A library for working with nomisma.org data

Nomisma.org is a collaborative project to provide stable digital representations of numismatic concepts according to the principles of Linked Open Data. (from http://nomisma.org)

Nomisma.org’s collaboration has led to a growing series of LOD applications on the web, but what may be the project’s most valuable contribution has sometimes been overlooked: from http://nomisma.org/datasets, you can download openly licensed datasets for all nomisma.org projects. The collaborators have had to establish standard representations of numismatic data for their applications to interact, so the datasets use predictable identifiers in predictable data structures. This opens the door to scholars interested in using the data in other ways.

Loading data with the nomisma library

The nomisma library is a cross-platform library for working with this freely available numismatic data. It defines classes that can read the RDF data from nomisma.org, and build objects modeling numismatic concepts like issues, mints, and hoards. Written in Scala, it is compiled to both JVM and javascript environments; binaries are available from JCenter. (See the github repository for details.)

With this week’s release of the 1.x series, the library can read and model data from the Online Coins of the Roman Empire project (OCRE, http://numismatics.org/ocre/).

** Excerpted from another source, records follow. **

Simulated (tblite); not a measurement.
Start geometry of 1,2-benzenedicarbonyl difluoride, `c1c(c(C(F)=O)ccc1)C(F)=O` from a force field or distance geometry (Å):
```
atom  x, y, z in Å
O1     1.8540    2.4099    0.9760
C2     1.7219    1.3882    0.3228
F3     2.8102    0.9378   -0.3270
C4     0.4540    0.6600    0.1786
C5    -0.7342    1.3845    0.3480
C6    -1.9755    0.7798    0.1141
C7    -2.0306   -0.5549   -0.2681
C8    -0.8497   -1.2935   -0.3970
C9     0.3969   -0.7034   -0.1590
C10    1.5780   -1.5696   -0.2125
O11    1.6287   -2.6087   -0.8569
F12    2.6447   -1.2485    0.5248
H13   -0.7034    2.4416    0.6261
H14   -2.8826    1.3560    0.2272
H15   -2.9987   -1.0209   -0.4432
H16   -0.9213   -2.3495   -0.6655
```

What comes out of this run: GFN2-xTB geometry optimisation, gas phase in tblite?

Here’s an illustration testing the library on a small sample of four issues in nomisma.org’s RDF format:

import edu.holycross.shot.nomisma._
val sampleRdf = "https://raw.githubusercontent.com/neelsmith/nomisma/master/jvm/src/test/resources/ocre_sample.rdf"
val sampleOcre = OcreSource.fromRdfUrl(sampleRdf)

// Check results:
val expectedSize = 4
require(sampleOcre.size == expectedSize)

Loading and parsing OCRE’s RDF is expensive (a download of the RDF data checks in at more than 150 megabytes), but not something we need to do regularly: the OCRE dataset seems to be fairly stable. The Ocre class can generate a simple delimited text summary of the data for each issue:

val delimitedText: String = sampleOcre.cex

Applied to the 150 megabyte source from nomisma.org, the resulting string is a little over 19 megabytes. It represents each issue in 15 columns delimited by the pound sign #, and includes a header row.

val rows = delimitedText.split("\n")

val expectedHeader = "ID#Label#Denomination#Metal#Authority#Mint#Region#ObvType#ObvLegend#ObvPortraitId#RevType#RevLegend#RevPortraitId#StartDate#EndDate"
require(rows(0) == expectedHeader)

val columnLabels = rows(0).split("#")
val expectedColumns = 15
require (columnLabels.size == expectedColumns)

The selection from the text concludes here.